Prehysterical Pogo

Updated with a new link at the bottom.

Walt Kelly started his career on the east coast in early comic books, pre-Superman. He then shifted to working at Disney, where he was initially in the story department and later moved to being an animator. His credits include features like Pinocchio, Dumbo and The Reluctant Dragon and shorts like The Nifty Nineties.

He left Disney at the time of the strike and returned to the east coast, where he spent the bulk of the 1940s creating comic book stories for Dell comics of various kinds. One of his strips in Animal Comics developed into Pogo. Starting in 1948, Kelly went to work for the New York Star as an illustrator and art director. He took Pogo along with him as a comic strip. When the Star folded, Pogo found a home in syndication and continued beyond Kelly's death.

In 1966, something happened to Kelly to cause him to send his characters to Mars (though it turned out to be the Australian outback). Perhaps it was boredom or perhaps Kelly was inspired by something, but the 14 month sequence in Prehysteria became the artistic highlight of his time drawing Pogo. The setting allowed him to create fantasy characters and landscapes more elaborate than anything he'd previously done in the strip.

Thomas Haller Buchanan, with the help of Ger Apeldoorn, has created a blog that intends to reprint the entire sequence (with some related sidetrips). The place to start is at the bottom of this page and continue upwards.

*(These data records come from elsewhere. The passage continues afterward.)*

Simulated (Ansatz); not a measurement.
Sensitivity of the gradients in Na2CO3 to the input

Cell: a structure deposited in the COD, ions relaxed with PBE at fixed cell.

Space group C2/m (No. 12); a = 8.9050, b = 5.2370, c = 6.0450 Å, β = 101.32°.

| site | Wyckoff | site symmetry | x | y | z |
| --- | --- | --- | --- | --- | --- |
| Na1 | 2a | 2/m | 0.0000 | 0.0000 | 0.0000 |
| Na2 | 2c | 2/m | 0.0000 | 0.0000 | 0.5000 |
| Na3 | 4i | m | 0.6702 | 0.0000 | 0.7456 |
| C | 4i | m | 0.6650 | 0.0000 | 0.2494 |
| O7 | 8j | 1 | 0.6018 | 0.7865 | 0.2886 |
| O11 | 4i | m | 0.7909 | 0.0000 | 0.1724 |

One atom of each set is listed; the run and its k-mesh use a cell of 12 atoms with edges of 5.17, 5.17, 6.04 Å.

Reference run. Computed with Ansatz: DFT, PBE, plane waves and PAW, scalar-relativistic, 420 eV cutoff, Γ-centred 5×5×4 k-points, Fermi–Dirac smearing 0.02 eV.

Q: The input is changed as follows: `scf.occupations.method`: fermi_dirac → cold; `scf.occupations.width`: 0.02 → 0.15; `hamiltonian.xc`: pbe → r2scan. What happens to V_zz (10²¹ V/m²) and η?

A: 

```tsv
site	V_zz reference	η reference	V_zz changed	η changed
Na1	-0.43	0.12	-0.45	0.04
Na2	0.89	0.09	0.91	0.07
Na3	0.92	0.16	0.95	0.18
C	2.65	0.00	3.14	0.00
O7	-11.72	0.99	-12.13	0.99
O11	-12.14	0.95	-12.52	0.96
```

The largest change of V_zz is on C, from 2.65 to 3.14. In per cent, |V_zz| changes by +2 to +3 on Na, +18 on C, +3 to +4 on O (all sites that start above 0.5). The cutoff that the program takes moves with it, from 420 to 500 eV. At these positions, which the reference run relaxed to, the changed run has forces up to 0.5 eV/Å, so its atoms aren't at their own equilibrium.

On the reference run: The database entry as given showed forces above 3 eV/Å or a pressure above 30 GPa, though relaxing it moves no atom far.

Kelly is not to everyone's taste. However, even if you don't share his sense of humour or interest in politics, you have to admire his cartooning chops. His use of the brush is universally admired by cartoonists and his poses are highly influenced by animation, using a character's whole body to communicate the character's emotional state. If you are unfamiliar with Kelly's work, I urge you to take a look.

(Specifically, look at this Sunday page. If that isn't a thing of cartoon beauty, I don't know what is.)